A resilient and good supply value chain for electrolyser manufacturing is essential to achieve our goals.
Europe has set good grounds to compete better in the race to provide with this essential piece of clean technology to the ground. However, it is still lots of work to do which can be seen as plenty of opportunities for Europe to take.
The very recent report published by the IEA: Advancing Clean Technology Manufacturing: An Energy Technology Perspectives compares different clean technologies and includes electrolysers.
These are the main takeaways from the report focusing on electrolysis:
Current Status and Trends
Manufacturing Capacity: Existing manufacturing capacity for electrolysers could already deliver approximately 15% of the deployment needs by 2030, as outlined in the IEA's Net Zero Emissions by 2050 Scenario (NZE Scenario). Even with much more conservative volume goals (i.e. 200 Mt by 2050), this capacity will need to increase considerably.
Investment Growth: Investment in electrolyser manufacturing grew faster in 2023, although the gains were not as dramatic as other technologies such as solar PV and batteries.
Geographic Distribution: The geographic concentration of electrolyser manufacturing is high, primarily in China, the United States, and the European Union. There is minimal investment in electrolyser manufacturing outside these major hubs.
Key Insights
Cost Competitiveness: China remains the lowest-cost producer for electrolysers before accounting for explicit supportive policy measures. This provides China a competitive edge in the manufacturing of electrolysers.
Operational Costs: Operational costs, including energy, material, component, and labor costs, contribute significantly to the overall production cost. Reducing these costs is essential for improving the competitiveness of electrolyser manufacturing.
Investment Requirements: Facilities in the United States and Europe are typically more expensive to set up than those in China. Capital expenditure for manufacturing plants in these regions is 70% to 130% higher per unit of output capacity compared to China. High efficient technologies as SOECs will help to reduce this gap.
Challenges and Opportunities
Supply Chain Integration: Enhancing synergies from supply chain integration is crucial for reducing costs and improving the efficiency of electrolyser manufacturing.
Innovation: Continuous innovation in manufacturing processes and technology is necessary to overcome high-cost factors and maintain manufacturing competitiveness. Policies that support R&D, rapid prototyping, and scale-up of production are important.
Policy Support: Strong policy support, including R&D grants, project finance, and training programs for skilled workers, can help attract investments and foster growth in electrolyser manufacturing.
Future Outlook
Capacity Expansion: If all announced expansions for electrolyser manufacturing are realized, the output could meet the deployment needs for 2030. However, significant investments and policy support will be required to achieve this.

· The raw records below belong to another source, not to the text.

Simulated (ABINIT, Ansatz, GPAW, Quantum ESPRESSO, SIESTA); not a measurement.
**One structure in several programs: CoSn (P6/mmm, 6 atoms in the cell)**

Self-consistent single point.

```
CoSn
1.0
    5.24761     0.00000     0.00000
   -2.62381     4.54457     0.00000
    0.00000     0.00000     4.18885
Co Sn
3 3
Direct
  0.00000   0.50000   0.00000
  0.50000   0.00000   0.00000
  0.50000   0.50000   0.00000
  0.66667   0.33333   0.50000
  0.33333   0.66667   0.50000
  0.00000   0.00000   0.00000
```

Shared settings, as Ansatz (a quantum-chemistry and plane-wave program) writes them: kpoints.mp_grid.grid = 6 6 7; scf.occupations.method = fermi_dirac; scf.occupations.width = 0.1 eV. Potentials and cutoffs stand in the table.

Global Distribution: The future of electrolyser manufacturing will likely see continued dominance by China, with the United States and the European Union also playing significant roles. Efforts to diversify manufacturing capacity to other regions will be necessary to ensure global supply chain resilience. In addition, the development of both PEM and SOEC will even this dominance.
Let’s harness these insights to drive forward the electrolyser manufacturing sector and support a sustainable future.